I’ve wanted to do this for a long time now. Oh, how I love it when a plan comes together.

As I was growing up, my family watched holiday television specials that featured a variety of beloved artists performing favorite Christmas songs. I may not have the stuff to host a TV show, but I have website, and I’ve been blessed by some generous musicians who have agreed to participate in a Playlist party.

Joe Henry, photographed by Daniel Wheeler.
Joe Henry, photographed by Daniel Wheeler.

So grab your headphones.

This post is the first of several playlists I’ve requested from some of the musicians and writers I admire and enjoy most.

You’ll probably cheer for some of your familiar recordings, you’ll probably discover some new tracks. Feel free to take notes, listen to performances, and build your own holiday playlist to share with us in the Comments.

Our first Christmas Playlist Party host? Please welcome Grammy award-winning producer, poet, and musician Joe Henry, whose new album Invisible Hour is, at this writing, my favorite record of 2014 and the one I have played most often. In February, he’ll join the patron saint of this blog, Sam Phillips, for two shows at Largo at the Coronet — a concert dream I’ve longed to see fulfilled, and it’s happening too far away for me to get there. Argh!

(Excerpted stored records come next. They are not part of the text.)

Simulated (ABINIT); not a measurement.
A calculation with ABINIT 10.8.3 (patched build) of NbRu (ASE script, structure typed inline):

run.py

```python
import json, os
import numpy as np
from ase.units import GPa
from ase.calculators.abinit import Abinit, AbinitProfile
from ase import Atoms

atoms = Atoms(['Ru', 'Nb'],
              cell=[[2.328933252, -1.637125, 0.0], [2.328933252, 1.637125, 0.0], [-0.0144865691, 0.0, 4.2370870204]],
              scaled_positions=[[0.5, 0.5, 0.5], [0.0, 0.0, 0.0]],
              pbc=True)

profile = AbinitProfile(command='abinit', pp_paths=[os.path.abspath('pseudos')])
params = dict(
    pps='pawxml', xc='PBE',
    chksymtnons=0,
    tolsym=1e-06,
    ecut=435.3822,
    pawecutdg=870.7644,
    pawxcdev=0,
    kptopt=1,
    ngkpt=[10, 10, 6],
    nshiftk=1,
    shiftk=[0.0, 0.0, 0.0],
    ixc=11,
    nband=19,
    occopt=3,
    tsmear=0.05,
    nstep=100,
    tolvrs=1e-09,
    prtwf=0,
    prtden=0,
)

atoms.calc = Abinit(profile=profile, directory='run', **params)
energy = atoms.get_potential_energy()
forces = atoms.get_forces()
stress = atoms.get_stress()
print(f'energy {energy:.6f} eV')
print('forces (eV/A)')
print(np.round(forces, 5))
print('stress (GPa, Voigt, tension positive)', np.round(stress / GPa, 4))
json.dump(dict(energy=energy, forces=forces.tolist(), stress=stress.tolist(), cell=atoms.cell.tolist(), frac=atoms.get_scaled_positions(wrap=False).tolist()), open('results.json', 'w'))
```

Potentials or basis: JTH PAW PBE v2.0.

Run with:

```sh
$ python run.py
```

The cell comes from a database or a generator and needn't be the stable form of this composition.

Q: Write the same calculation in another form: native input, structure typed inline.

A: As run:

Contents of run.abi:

[UPDATE: What’s more — I’ve just learned that today is Joe’s birthday. So raise a mug of morning joe to Joe!]

Okay, Joe — what Christmas recordings would you include in a playlist of your favorites?



“CRY OF A TINY BABE” – Bruce Cockburn

This song comes from the very first recording session that I ever attended as any kind of “producer” (other than my own). It was 1991, and, with this album, I had just begun my apprenticeship with T Bone Burnett.

T was away from the studio when Bruce and his crack band — which included Jim Keltner, Booker T., and Edgar Meyer, among others — began to play through this song for the first time; and my biggest contribution to the project was that I instructed the engineer to press “record” as they did so.

By the end of this long, languid, and emotional take, drummer Jim Keltner was streaming literal tears, as was I. And it was the only time they played it.



It matters little to me, ultimately, who sings this song — and matters not at all in what language: the message of this song is perfectly contained in its sublime melody. But if my wife were asked in the isolation booth of a quiz show to identify my default allegiance, she would rightly say it lies with Sinatra.



A weeper to be sure, originating as this song does from the years of the Second World War. As deftly as the best country song might, we aren’t really notified until the ultimate line that the singer will, in fact, not be home for the holidays (if ever at all), except in the loneliness of his dreams; but there is rich beauty nonetheless in the reverie of what matters — which, in this case, is the belief that somewhere, far from the extravagant violence of the foxhole, there is love and kinship waiting, right where and as he left it.



Speaking of country songs, here is a song from one of the true masters of my lifetime. A blue-collar anthem to holding on; to celebrating what remains once the traditional observances have become untenable; a hymn to austerity, and a prayer that looks toward better times ahead; and a determination to hold ones breath through the rowdy celebrations of those more fortunate. In truth: it is not often that I turn to any Christmas music that wasn’t sung by either Frank, Bing, Dean, Ella, Nat, or Ray; but as with the selection from Bruce Cockburn above, this one from Merle transcends era distinctions and moves into the realm of the timeless.


[Overstreet’s note: Joe Henry sings along with Sam Phillips on “Silent Night” on her Christmas EP Cold Dark Night, which subscribers to Sam’s “Long Play” music experience were lucky enough to enjoy. I picked the Choir of Kings College, Cambridge, performing “In the Bleak Midwinter” for this playlist.]


Both of these songs meet me at the same lonesome station –both serving as deep mediations upon human frailty and fear, and the ways in which love and forgiveness –gratitude and service- override the terror of our mortality. In the case of each, the melody itself invites stillness and peace; and each offers up a perfect vignette: a moment of true human recognition and surrender.

The final verse of “In The Bleak Midwinter” is one that, personally, I have never fully uttered, when trying to sing along at, say, a midnight Christmas Eve service — so chokingly emotional do I find its affirmations of humility:

What can I give thee, poor as I am?

If I were a shepherd, I would give a lamb;

If I were a wise man, I would do my part—

But what I have, I give thee: give thee my heart.

You don’t have to identify as a “Christian” (and I don’t, formally) to feel the resonance of this sentiment: that we each, within our humble means, have something of great value to offer.

Love to all,

Joe Henry


Thanks, Joe.

By the way, I’ll be publishing some long-overdue reflections on Invisible Hour soon. Watch for that. And stay tuned for more Christmas playlists here at Looking Closer in the next few weeks. I’ll let our upcoming guest hosts surprise you.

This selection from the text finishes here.